Time-sharing class and fixed class

The goal of the time-sharing policy is to provide good response time to interactive processes and LWPs and good throughput to CPU-bound processes and LWPs. The scheduler switches CPU allocation frequently enough to provide good response time, but not so frequently that it spends too much time doing the switching. Time slices are typically a few hundred milliseconds.

The time-sharing policy changes priorities dynamically and assigns time slices of different lengths. The scheduler raises the priority of an LWP that sleeps after only a little CPU use (an LWP sleeps, for example, when it starts an I/O operation such as a terminal read or a disk read); frequent sleeps are characteristic of interactive tasks such as editing and running simple shell commands. On the other hand, the time-sharing policy lowers the priority of an LWP that uses the CPU for long periods without sleeping.

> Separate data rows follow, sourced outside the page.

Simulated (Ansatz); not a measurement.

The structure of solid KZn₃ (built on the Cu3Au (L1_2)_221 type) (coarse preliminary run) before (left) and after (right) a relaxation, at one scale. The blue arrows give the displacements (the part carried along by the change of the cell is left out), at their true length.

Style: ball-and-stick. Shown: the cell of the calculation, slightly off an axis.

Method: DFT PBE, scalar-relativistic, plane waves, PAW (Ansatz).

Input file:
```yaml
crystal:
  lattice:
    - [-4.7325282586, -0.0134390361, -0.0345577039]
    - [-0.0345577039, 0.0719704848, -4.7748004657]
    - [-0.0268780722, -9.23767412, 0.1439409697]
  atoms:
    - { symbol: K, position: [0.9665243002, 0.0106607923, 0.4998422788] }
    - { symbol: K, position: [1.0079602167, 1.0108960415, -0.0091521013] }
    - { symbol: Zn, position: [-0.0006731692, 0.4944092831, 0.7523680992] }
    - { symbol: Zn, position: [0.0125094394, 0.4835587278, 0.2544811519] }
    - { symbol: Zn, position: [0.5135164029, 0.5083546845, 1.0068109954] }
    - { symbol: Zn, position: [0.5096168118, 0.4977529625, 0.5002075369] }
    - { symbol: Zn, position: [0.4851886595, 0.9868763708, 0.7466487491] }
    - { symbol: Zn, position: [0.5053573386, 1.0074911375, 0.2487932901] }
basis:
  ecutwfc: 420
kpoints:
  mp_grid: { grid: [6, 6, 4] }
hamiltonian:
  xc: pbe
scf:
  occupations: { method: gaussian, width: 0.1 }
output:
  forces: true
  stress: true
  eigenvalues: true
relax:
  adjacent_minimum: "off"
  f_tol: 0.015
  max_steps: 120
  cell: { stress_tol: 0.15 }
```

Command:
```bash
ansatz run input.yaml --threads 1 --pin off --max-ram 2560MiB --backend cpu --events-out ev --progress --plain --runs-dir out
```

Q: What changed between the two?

The default time-sharing policy gives larger time slices to LWPs with lower priorities. An LWP with a low priority is likely to be CPU-bound. Other LWPs get the CPU first, but when a low-priority LWP finally gets the CPU, it gets a bigger chunk of time. If a higher-priority LWP becomes runnable during a time slice, however, it preempts the running process or LWP.

The scheduler manages time-sharing processes and LWPs using configurable parameters in the time-sharing parameter table ts_dptbl. This table contains information specific to the time-sharing class.

The default fixed class policy is similar to the default time-sharing policy except that the priorities and time slices given to fixed class processes or LWPs do not degrade over time. The fc_dptbl parameter table contains information specific to the fixed class.